The first day of Spring is next Tuesday, but things have already heated up to 80's. The summer will be brutal, and resistance is futile. I work best in the Summer. I love to open up the doors on either end of the studio and paint and sweat and drag the canvases outside. If I could ever afford to build a studio in coastal South America, I would have endless Summers forever.

I got the shipment notification today that my canvases will be here tomorrow. Four big, black-primed canvases to enjoy and contemplate and mark and stain and scrape. Cigar smoke will billow and twirl and the staple of Southern Summer, -Mexican beer, will be stacked in the fridge.

There's a few bottles of good rum at the studio as well for the longer nights when everything seems to work and you have to just sit and wonder at it all.






sunday ruminations

sunday morning coming down like that song by the Man in Black. there's sunlight and jazz and week-old cigar smoke and paint under the nails and these things rip away the veneer of the week. for all practical purposes, spring has arrived and set up camp. everything is in bloom, my allergies are kicking my ass and tomorrow is a holiday; one to be spent mostly here.

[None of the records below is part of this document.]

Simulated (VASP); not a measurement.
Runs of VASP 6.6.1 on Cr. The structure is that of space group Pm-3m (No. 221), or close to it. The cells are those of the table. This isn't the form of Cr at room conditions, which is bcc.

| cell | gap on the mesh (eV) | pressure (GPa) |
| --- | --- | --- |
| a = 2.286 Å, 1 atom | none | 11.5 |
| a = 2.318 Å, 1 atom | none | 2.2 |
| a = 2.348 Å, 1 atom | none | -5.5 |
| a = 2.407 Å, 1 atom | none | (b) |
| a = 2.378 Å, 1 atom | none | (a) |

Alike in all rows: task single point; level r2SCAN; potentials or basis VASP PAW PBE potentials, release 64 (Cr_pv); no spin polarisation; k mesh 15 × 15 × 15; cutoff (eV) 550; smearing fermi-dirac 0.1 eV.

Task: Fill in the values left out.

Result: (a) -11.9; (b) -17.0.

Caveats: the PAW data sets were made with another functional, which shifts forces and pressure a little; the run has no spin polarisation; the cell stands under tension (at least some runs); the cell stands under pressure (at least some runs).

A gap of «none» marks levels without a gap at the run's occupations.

there are hundreds of paintings in this space. no one is calling for them, but I keep making them because i can't stop. rebuffed with every attempt at juried shows I try, I guess I should feel discouraged but somehow I just don't. i feel alive and sure of hand.

four large canvases are on their way from somewhere in New Jersey. they are primed black for me and as such they are grab-and-go; a necessity in the madness of time that is marriage, parenthood, job and life. i've blogged many times about how my practice has become more efficient since the girls arrived. there's an immediacy and urgency to being in here that continues to take my work places it never went before. 2009 felt the year I started over, so perhaps I should cut myself a break for not achieving wild success yet.

I haven't painted with a brush for almost 3 years now and it strikes me that painting is, -at its best, a vernacular, -perhaps a creole. when you encounter something new and truly honest on canvas, it generally is also somewhat foreign, otherworldly. you can't fully understand the language, but you get the feeling. finding your voice and all that I guess.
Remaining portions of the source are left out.